# Hyperbolic Functions

### Hyperbolic Functions

Formulas:

i. $$\sinh x=\frac{{{e}^{x}}-{{e}^{-x}}}{2}$$

ii. $$\cosh x=\frac{{{e}^{x}}+{{e}^{-x}}}{2}$$

iii. $$\operatorname{sech}x=\frac{2}{{{e}^{x}}+{{e}^{-x}}}$$

iv. $$\cos echx=\frac{2}{{{e}^{x}}-{{e}^{-x}}}$$

v. $$\tanh x\ \ \ =\frac{{{e}^{x}}-{{e}^{-x}}}{{{e}^{x}}+{{e}^{-x}}}$$

vi. $$\coth x=\frac{{{e}^{x}}+{{e}^{-x}}}{{{e}^{x}}-{{e}^{-x}}}$$

vii. $${{\cosh }^{2}}x-{{\sinh }^{2}}x=1$$

viii. $$1-{{\tanh }^{2}}x={{\operatorname{sech}}^{2}}x$$

ix. $${{\sinh }^{-1}}x={{\log }_{e}}\{x+\sqrt{{{x}^{2}}+1}\}$$

x. $${{\cosh }^{-1}}x={{\log }_{e}}\{x+\sqrt{{{x}^{2}}-1}\}$$

xi. $${{\tanh }^{-1}}x=\frac{1}{2}{{\log }_{e}}\left( \frac{4x}{1-x} \right)$$

xii. $$\sinh 2x=2\sinh x\cosh x=\frac{2\tanh x}{1-{{\tanh }^{2}}x}$$

xiii. $$\cosh 2x={{\cosh }^{2}}x+{{\sinh }^{2}}x=1=\frac{1+{{\tanh }^{2}}x}{1-{{\tanh }^{2}}x}$$

xiv. $$\tanh (x+y)=\frac{\tanh x+\tanh y}{1-\tanh x.\tanh y}$$

xv. $$\tanh (x-y)=\frac{\tanh x-\tanh y}{1+\tanh x.\tanh y}$$

xvi. $$\coth (x+y)=\frac{\coth x.\coth y+1}{\coth x+\coth y}$$

xvii. $$\coth (x-y)=\frac{\coth x.\coth y-1}{\coth x-\coth y}$$

Example: If $$\mu ={{\log }_{e}}\left\{ \tan \left( \frac{\pi }{4}+\frac{\theta }{2} \right) \right\}$$ the prove that cosh μ = secθ.

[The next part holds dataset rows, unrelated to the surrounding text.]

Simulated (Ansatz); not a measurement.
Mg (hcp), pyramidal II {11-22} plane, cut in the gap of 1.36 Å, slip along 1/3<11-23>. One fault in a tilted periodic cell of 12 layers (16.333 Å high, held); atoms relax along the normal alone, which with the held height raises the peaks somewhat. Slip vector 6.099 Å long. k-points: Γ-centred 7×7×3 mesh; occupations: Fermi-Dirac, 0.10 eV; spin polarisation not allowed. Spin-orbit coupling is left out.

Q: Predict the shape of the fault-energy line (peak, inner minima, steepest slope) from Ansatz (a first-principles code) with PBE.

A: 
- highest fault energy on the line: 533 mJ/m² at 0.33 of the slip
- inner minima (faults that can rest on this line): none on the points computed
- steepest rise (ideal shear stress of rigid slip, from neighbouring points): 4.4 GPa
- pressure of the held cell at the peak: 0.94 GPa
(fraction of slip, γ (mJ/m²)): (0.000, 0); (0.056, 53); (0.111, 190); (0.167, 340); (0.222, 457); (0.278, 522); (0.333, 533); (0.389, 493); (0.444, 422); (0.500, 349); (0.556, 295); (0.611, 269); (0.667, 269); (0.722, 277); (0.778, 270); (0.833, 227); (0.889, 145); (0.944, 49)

Solution: $$\mu ={{\log }_{e}}\left\{ \tan \left( \frac{\pi }{4}+\frac{\theta }{2} \right) \right\}$$,

cosh μ = secθ

$$\mu ={{\log }_{e}}\left\{ \tan \left( \frac{\pi }{4}+\frac{\theta }{2} \right) \right\}$$,

$${{e}^{\mu }}=\tan \left( \frac{\pi }{4}+\frac{\theta }{2} \right)$$,

$${{e}^{-\mu }}=\cot \left( \frac{\pi }{4}+\frac{\theta }{2} \right)$$,

$$\cosh \mu =\frac{{{e}^{\mu }}+{{e}^{-\mu }}}{2}=\frac{1}{2}\left( \tan \left( \frac{\pi }{4}+\frac{\theta }{2} \right)+\cot \left( \frac{\pi }{4}+\frac{\theta }{2} \right) \right)$$,

$$=\frac{1}{2}\left( \frac{\sin \left( \frac{\pi }{4}+\frac{\theta }{2} \right)}{\cos \left( \frac{\pi }{4}+\frac{\theta }{2} \right)}+\frac{\cos \left( \frac{\pi }{4}+\frac{\theta }{2} \right)}{\sin \left( \frac{\pi }{4}+\frac{\theta }{2} \right)} \right)$$,

$$=\frac{1}{2}\left( \frac{{{\sin }^{2}}\left( \frac{\pi }{4}+\frac{\theta }{2} \right)+{{\cos }^{2}}\left( \frac{\pi }{4}+\frac{\theta }{2} \right)}{\sin \left( \frac{\pi }{4}+\frac{\theta }{2} \right)\cos \left( \frac{\pi }{4}+\frac{\theta }{2} \right)} \right)$$,

$$=\frac{1}{2}\left( \frac{1}{\sin \left( \frac{\pi }{4}+\frac{\theta }{2} \right)\cos \left( \frac{\pi }{4}+\frac{\theta }{2} \right)} \right)$$,

$$=\frac{1}{2\sin \left( \frac{\pi }{4}+\frac{\theta }{2} \right)\cos \left( \frac{\pi }{4}+\frac{\theta }{2} \right)}$$,

$$=\frac{1}{\sin \left\{ 2\left( \frac{\pi }{4}+\frac{\theta }{2} \right) \right\}}$$,

$$=\frac{1}{\sin \left( \frac{\pi }{2}+\theta \right)}$$,

$$=\frac{1}{\cos \theta }$$,

= secθ

Hence proved cosh μ = secθ.